The blind
Anna Bajek on the spectacle ‘Wojna’ (‘The war’) staged by the Department of Theatre and Drama of the University in Michigan

The blind

One of the lines from the spectacle ‘Wojna’ directed by Malcolm Tulip goes as follows: ‘We have lived in the darkness so long that we can’t see the light anymore’. War has rendered every character of Lars Norén’s drama dysfunctional, not just the Father (Ryan Rosenheim) who returns home blind after years of being away. The loss of sight could be understood metaphorically – the man has seen so many atrocities that he lost one of his senses along with a part of his sensitivity and thus he will never be able to look at the world like before. He was the one to experience war in a much stronger way than any other character – he fought at the front line. He literally personifies the quotation above which describes members of his family in a metaphorical way. The Father’s blindness is a permanent mark of war which has taken over and overshadowed everything in the world. It’s never going to end. Its influence over human lives will be felt by the generations to come and it will change the way to perceive reality. Leaving the American spectacle aside for a moment, the number of the blind is increasing – according to the Association for Researches on Causes of War at the University of Hamburg, there was a total of 32 wars and military conflicts in 2010 alone.
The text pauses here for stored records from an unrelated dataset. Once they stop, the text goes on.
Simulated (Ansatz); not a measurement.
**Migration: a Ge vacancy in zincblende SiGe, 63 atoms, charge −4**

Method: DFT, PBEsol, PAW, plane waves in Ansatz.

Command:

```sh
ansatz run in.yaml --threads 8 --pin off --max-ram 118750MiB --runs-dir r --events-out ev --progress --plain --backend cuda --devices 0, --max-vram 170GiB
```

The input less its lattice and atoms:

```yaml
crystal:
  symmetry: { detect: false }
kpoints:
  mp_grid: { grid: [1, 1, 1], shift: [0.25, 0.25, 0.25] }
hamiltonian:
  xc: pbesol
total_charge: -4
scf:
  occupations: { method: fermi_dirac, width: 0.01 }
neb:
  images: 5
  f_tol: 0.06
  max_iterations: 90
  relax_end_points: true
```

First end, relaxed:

In fact, the spectacle staged by students of acting from the University of Michigan refers to all 32 of those conflict, along with every other that has already happened and will be. The play is set in a nameless country destroyed by a war. We don’t know any details of the conflict. The story is general and universal, it is also set outside of any time-frames. Semira (Lauren Balon) compares her fate to the experience of a Jewish woman during World War 2, the protagonist of a book she is reading, but the plot reflects a situation that could be caused by any conflict. The most important plot twist in Norén’s drama resembles the matrix of ‘Brothers’ directed by Jim Sheridan, even though is not as psychologically profound. In Sheridan’s film, a soldier who fought in Afghanistan returns home. He was pronounced dead and while he was absent, his wife engaged in a relationship with his younger brother.
The low-key spectacle by Tulip, written for five young actors, is very similar, but the affair remains a secret – the Father never learns that the Mother (Lila Hood) got involved with his brother (Aaron Huey). His blindness prevents him from discovering this secret so diligently hidden from him by his wife. The whole structure of the drama is based on this secret – the Father cannot discover the truth. Another important part of the text is the history and the character of the family which, before the Father’s return, consisted of the Mother and two daughters – Semira and Beenina (Zoey Bond). Those two are in contrast to each other. The former cannot find her place in the world as she is immature, the latter is a prostitute dying to leave town. To them, Disneyland or Germany seem like unreachable utopias and places from a better word, so strikingly different from poverty and famine they see on the daily basis. Here, everything has been contaminated – a neighbor raping one of the women is probably just an episode of a much more complex story.
Even when the Mother along with Ivan and her daughter are trying to run away, leaving the crippled Father, the symbol of war, behind, the lights flash and one can hear a loud bang. This is the end of the show. The attempt to get away from this world eventually failed.
Even though ‘Wojna’ is not innovative in its form or plot and it’s a rather general tale, quality acting is the strong point of the spectacle. One watches it from a close distance, as the audience surround the small stage and this device is crucial to the reception of the spectacle. Students act against each other, constantly interacting in an exuberant way. It would be difficult to point out the lead role or single out anyone, but the most intriguing character and probably the most tragic one is the Father played by Ryan Rosenheim. On the other hand, it would be even more difficult to sympathize with him.